AUSTIN, Texas — Capital Metro announced its Project Connect transit system on Tuesday, which includes more MetroRail options and the construction of an underground tunnel housing a light rail system in the Downtown Austin area.
The tunnel is a portion of one of two proposed transitways designed to alleviate downtown traffic and prevent cars from getting stuck behind a transit vehicle, according to city documents.
The second proposal suggests dedicating a bus lane for CapMetro transit vehicles. According to City documents, this plan would reach capacity by 2040.
"We could spend billions of dollars to do a bus system ... but within years of completing it ... it would already gonna be over capacity," Mayor Steve Adler said.
CapMetro said it has seen 15 straight months of increased ridership. As a result, the organization suggests the need for long-term investment in city transportation that is safe and transformative, to address both current and future capacity needs.
"We are experiencing tremendous growth and there are no signs that that's gonna slow down any time soon ... There will be an opportunity I believe on the 2020 ballet for our voters to really approve a transformational system for our city," Mayor Pro-tem Delia Garza said. "There is no question, we have to do something."

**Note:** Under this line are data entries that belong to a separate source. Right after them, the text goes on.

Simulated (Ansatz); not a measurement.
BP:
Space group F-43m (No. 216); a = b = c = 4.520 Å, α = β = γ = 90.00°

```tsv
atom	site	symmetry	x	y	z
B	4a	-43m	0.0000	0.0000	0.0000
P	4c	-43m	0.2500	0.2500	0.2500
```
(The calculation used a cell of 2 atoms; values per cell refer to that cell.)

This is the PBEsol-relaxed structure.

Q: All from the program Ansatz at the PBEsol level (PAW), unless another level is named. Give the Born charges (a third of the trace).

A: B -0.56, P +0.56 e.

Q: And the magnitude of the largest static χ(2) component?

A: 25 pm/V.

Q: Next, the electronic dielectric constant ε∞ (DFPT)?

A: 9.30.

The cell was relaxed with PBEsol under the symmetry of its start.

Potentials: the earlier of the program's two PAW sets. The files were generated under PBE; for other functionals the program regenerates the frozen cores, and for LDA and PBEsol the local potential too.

Here is a look at what future transit services could look like:
Austin City Council and CapMetro will make decisions in the coming months about how to invest in Project Connect in partnership community members.
"If we don't do it, then quite frankly I don't want to hear people complaining about congestion over the next 20 years," Adler said.
Project Connect would be a long-term investment for the City of Austin and CapMetro, and nearly 40% of the cost could be covered by federal grants that CapMetro can apply for. In order to qualify for the federal grants, there would need to be a long-term local commitment to fund the project.
"We have to demonstrate that we will make an investment as a local community in order to access those federal funds," Austin City councilmember Ann Kitchen said.
The "long-term local commitment" to fund Project Connect would include:
- CapMetro revenue
- Potential of new funding sources from CapMetro
- Vehicle emissions tax
- Fare revenue
- Parking revenue
- Reallocation of existing funding
- Value capture opportunities (such as Tax Increment Reinvestment Zones)
- Voter-approved bonds
- Tax rate election
Moving forward, CapMetro gave KVUE this timeline for the next steps of Project Connect:
CapMetro presents the recommended initial set of projects to the community. This is known as the locally preferred alternative, or LPA, when considered as part of the federal funding process.
March 2020 to May 2020
Community outreach and education about recommended projects
CapMetro board and Austin City Council decision point on potential investment and program approval
Ongoing Project Connect education and outreach
Possible referendum that could include Project Connect investments
2021 and beyond
Project Connect potentially kicks off
"For the next couple of months ... actually all the way through May, we'll be talking with the public ... with CapMetro and with the city of Austin about what's the best option," Kitchen said.
Here is a breakdown of the costs for the different proposed options of Project Connect:
Each of the 10 columns in the costs summary graphic shows what each option would cost the public.
For example, if the city of Austin Right of Way LRT Street Level with tunnel option were to be picked, it would cost a total of $7.6 billion ($5.9 billion plus the $1.7 billion Project Connect system elements plan below). Around 40% of that option ($3 billion) would be funded by the federal grants and 60% ($4.6 billion) would come from the long-term local funding commitment.
In another example, say the overall system vision BRT elevated option were chosen, that option would cost a total of $7.2 billion ($5.5 billion plus the $1.7 billion Project Connect system elements plan below). Around 40% of that option ($2.9 billion) would be funded by the federal grants and 60% ($4.3 billion) would come from the long-term local funding commitment.